The truth is far more frightening.

You might think that armies of professional astronomers are busily scanning the skies to discover threatening meteoroids; the truth is that such research is very poorly funded. Much of the work relies upon amateur astronomers.

Consider the case of the meteoroid discovered on January 13th, 2004. On that date, four automated pictures were posted on the website of the Minor Planet Center, in Cambridge, Massachusetts. An amateur in Germany used these pictures to calculate that the object's brightness would increase forty times over the next twenty-four hours -- just as the headlights of a car speeding towards you will suddenly get brighter.

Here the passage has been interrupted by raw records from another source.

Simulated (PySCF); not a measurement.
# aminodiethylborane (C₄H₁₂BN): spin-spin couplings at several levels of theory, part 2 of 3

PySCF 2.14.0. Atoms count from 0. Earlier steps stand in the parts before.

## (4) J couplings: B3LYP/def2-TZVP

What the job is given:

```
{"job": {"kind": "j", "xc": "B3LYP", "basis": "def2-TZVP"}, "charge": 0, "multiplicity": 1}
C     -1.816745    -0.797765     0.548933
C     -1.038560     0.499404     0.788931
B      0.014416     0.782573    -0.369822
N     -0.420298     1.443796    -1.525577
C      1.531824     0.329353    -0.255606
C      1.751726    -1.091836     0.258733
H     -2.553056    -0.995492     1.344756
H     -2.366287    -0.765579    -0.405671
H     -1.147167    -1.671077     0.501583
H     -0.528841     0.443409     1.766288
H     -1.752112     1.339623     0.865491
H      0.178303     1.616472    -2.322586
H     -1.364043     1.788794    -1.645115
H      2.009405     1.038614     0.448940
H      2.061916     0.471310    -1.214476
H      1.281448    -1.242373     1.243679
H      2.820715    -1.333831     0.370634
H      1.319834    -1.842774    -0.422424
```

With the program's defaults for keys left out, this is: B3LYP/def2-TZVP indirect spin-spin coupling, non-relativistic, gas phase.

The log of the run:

This object soon had a name: 2004 AS1. (Part of the problem scientists have in communicating science to the public is the use of such unwieldy, unmarketable terms.) NASA's Steve Chesley wrote an email to his colleagues suggesting that 2004 AS1 had a one in four chance of hitting the planet within the next few hours. Scientists seriously considered alerting President Bush, in order to initiate a national and worldwide emergency response.

As it turned out, 2004 AS1 did not hit our planet. Nine hours after the alarm first began, an amateur astronomer's photograph clarified the trajectory, showing that it posed no danger. Lessons learned: the initial alert and correct trajectory came from amateurs, and we had only a few hours warning.

What about larger objects? Wouldn't we have time if something really big were headed our way? The 1997 comet Hale-Bopp -- whose arrival spurred the mass suicide of the Heaven's Gate cult -- was about 25 miles in diameter. Had Hale-Bopp hit Earth, it would have, in the words of astronomer Phil Plait, "made the asteroid impact that wiped out the dinosaurs look like a wet firecracker."

Hale-Bopp was discovered only two years before its passage by Earth, not nearly enough time to divert the comet. So much for the Deep Impact scenario.

What is being done to identify potential threats? The good news is that Congress has passed two bills--1998's Spaceguard Survey, and 2005's George E. Brown Near-Earth Object Survey--to identify potential hazards. The bad news is that these programs have never been seriously funded.

A National Research Council report released last Friday revealed that only $4 million annually has been allotted to identify civilization-ending near-Earth objects (NEOs). Of the $3.1 trillion in the 2009 US federal budget, four million dollars represents only 0.000129%. To put it in more concrete terms, if your salary was $40,000 last year, you would have spent 5 cents protecting yourself.

The NRC report described this level of funding as "insufficient to detect the major NEOs that may present a tangible threat to humanity," and noted:

"Congress has mandated that NASA discover 90 percent of all near-Earth objects 140 meters in diameter or greater by 2020. The administration has not requested and Congress has not appropriated new funds to meet this objective."

Is 140 meters sufficient? The meteorite that formed Meteor Crater in Arizona is estimated to have been about 40 meters in diameter. The object which flattened 2,000 square kilometers in Siberia in 1908 was only a few tens of meters. 2004 AS1 -- unknown until it was nearly upon Earth -- is 500 meters in diameter. Imagine the casualties if one of these objects were to fall on New York or Los Angeles today. Of course, a direct hit on a city is unlikely -- a meteorite is much more likely to strike the ocean, generating a tsunami that would kill people along huge swaths of shoreline.

A minimal investment studying NEOs could have a major benefit. Yet, instead of increasing funding for basic scientific research, America is choosing to move the other direction. The Arecibo Observatory, for example, is one of major tools in NEO research; it may shut down next year due to a lack of funding.

We may be tempted to defer spending on science. We may think, like the crew of the Titanic, that we don't need to worry as our planet sails along, that anything big enough to cause serious harm will be visible from a long way off. We all know how well this thinking worked out for the Titanic.